Wednesday, May 12, 2004

Did Freepers help kill Nick Berg?

FreeRepublic is a reactionary hate site where fanatics plan "hit" campaigns against any perceived enemy. You may recall the episode in which the Freepers published personal information identifying the waitress who dared to card the holy and untouchable (albeit underaged) Bush daughters. The intention, obviously, was to ease the way for any "holy warrior" who wanted to harass, attack or frighten the woman.

Freeper thugs resort to such scurrilous tactics all the time. They even turned against Jessica Lynch when she refused to go along with the administration's propaganda campaign.

One of their targets was Michael Berg, the father of Nick Berg, the latest victim of Al Qaeda.

In this instance, the Freeper hate campaign may have led to a death.

Michael Berg had participated in an anti-war rally sponsored by A.N.S.W.E.R. The Freepers thus put his name and the name of his company on a public enemies list.
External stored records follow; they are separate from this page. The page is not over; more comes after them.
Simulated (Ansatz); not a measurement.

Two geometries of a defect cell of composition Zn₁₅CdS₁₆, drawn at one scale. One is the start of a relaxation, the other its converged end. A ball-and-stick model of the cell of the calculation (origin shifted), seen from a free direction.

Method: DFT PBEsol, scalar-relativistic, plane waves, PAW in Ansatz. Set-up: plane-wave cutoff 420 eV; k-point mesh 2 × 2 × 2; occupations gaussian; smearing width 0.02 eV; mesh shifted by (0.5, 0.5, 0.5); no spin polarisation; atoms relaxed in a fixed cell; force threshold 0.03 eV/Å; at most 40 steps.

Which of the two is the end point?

Perhaps unknown to the Freepers (and to the Bush administration), Nick Berg, the son, supported the war. The younger Berg was in Iraq for business reasons when he was detained by Iraqi police. The New York Times tells the story:

The Iraqi police took Nicholas Berg, 26, into custody on March 24 and held him in a jail that he described in the message as managed by Iraqis with oversight from United States Military Police forces. He wrote that federal agents had questioned his reasons for being there, whether he had ever built a pipe bomb or had been in Iran.

"They can detain him and deny him his basic civil rights of a lawyer, a phone call or even a charge for 13 days, but they can't get him" on a plane, David Berg said.

Apparently in a response to the accusations that the actions of the military in Iraq exposed their son to worsening danger, the F.B.I. released a statement saying that Nicholas Berg had not heeded its warnings and that he had declined their assistance in leaving Iraq.

The conflicting accounts continued to swirl around Mr. Berg's detention and release. In Baghdad, a senior adviser for the Coalition Provisional Authority, Dan Senor, reiterated that Mr. Berg had never been in military custody.

"My understanding," Mr. Senor said of the Iraqi police, "is that they suspected that he was involved/engaged in suspicious activities. U.S. authorities were notified. The F.B.I. visited with Mr. Berg on three occasions when he was in Iraqi police detention and determined that he was not involved with any criminal or terrorist activities. Mr. Berg was released on April 6, and it is my understanding he was advised to leave the country."

That position prompted the family's decision to read Mr. Berg's e-mail message to The New York Times. In it, he described the presence of American military police officers, as well as the federal agents' visits, to the Mosul jail.

"The Iraqi police is mentioned frequently, which is, of course, absurd, because there is no Iraqi government right now," David Berg said. "And if you think about it, to be detained by the Iraqi police without the U.S. government's knowing would be tantamount to kidnapping."

It is clear that the Iraqi police would never have acted against Nick Berg -- or any other American citizen -- without approval from the occupation forces. The questions are these:

Was Nick Berg detained because he was the son of a man placed on the Freeper retaliation list?

Are there people in our military and in the Republican establishment who privately endorse and collude with the Freepers' vile tactics? (I suspect so.)

If Nick Berg were not detained, would he -- as his family claims -- have been able to leave Iraq before the insurgency became so heated?

The Freepers will never consider the possibility that their Nazi-fied tactics may have led to tragedy. Like their hero Bush, Freeper fanatics are incapable of admitting they may ever have been wrong on any subject. Such individuals know but one mode: Attack, attack, attack. They just don't do introspection.